A NIOSH Science Blog post

Hear and Now Noise Safety Challenge winners: Part 2 of 3

December 20, 2016

By Garrett Burnett, MS, MBA and Amanda Terminello, MPH

Every year 22 million workers are at risk of losing their hearing from workplace noise hazards. Work-related hearing loss is a widespread problem, but it is a problem that can be solved. On August 1, 2016, NIOSH, OSHA, and MSHA issued a challenge to inventors and entrepreneurs with the dual goals of inspiring creative ideas and raising business awareness of the market for workplace safety innovation. More than 30 entries were submitted and the top ten were invited to present their ideas at the Hear and Now Noise Safety Challenge event on October 27, 2016. A panel of judges consisting of business experts, investors, and innovation specialists listened to pitches, asked questions, and selected three winners based on the assumed effectiveness of the solution combined with its commercial viability. This blog entry is the second in a three-part series summarizing the solutions presented by the Challenge winners and finalists. References to products or services do not constitute an endorsement by NIOSH or the U.S. government.

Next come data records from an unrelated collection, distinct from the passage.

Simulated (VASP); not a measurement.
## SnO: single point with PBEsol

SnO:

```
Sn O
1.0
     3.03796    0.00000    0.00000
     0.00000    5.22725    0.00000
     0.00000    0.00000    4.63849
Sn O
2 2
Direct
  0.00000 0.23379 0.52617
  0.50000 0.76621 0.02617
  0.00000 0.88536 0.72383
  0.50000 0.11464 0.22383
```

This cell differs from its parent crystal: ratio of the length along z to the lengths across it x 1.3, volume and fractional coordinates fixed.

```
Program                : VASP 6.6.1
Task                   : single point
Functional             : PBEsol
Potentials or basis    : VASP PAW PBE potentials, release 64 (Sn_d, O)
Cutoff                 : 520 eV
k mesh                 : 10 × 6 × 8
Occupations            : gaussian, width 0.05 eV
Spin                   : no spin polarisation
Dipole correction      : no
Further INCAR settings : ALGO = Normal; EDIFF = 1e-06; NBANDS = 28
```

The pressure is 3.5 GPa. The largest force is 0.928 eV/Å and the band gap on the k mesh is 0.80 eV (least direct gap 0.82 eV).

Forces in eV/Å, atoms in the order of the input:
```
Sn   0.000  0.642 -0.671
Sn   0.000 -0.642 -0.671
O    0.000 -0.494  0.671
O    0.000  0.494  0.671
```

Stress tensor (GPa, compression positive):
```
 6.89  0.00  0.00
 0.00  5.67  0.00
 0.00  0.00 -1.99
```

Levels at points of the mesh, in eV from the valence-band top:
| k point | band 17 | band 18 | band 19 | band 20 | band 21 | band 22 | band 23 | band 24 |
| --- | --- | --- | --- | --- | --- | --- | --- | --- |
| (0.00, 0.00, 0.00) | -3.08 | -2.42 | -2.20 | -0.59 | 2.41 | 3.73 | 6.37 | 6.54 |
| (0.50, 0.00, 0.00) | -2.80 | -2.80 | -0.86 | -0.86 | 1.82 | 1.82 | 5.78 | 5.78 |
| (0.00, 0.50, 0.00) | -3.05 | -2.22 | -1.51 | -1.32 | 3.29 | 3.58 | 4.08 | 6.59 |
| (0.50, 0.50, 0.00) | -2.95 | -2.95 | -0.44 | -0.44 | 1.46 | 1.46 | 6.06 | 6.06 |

Finalists: Manesha Kachroo and Bibek Das

Manesha Kachroo is the founder and CEO and Bibek Das is the president and CTO for a Houston-based company that provides safety support to other businesses. Both are engineers who love to solve problems. In their work, Ms. Kachroo and Mr. Das saw a big problem that needed to be solved: risk of hearing loss from exposure to job-related noise. They recognized that despite decades of traditional regulatory and administrative interventions,  hearing loss is still a pervasive issue. In the manufacturing sector, for example, the Bureau of Labor Statistics reported that hearing loss is the most commonly recorded occupational illness (17,700 cases out of 59,100 cases), accounting for 1 in 9 recordable illnesses. In considering the problem, Ms. Kachroo noted that there “isn’t any holistic solution for this on a single platform that is user-friendly and that caters to the needs of the individual customer.” Ms. Kachroo and Mr. Das were inspired to begin thinking creatively about how workers and managers could proactively manage exposure to and protection against industrial noise. They sketched out ways they could combine their deep experience in the safety and continuous improvement universe with technology to protect workers’ hearing.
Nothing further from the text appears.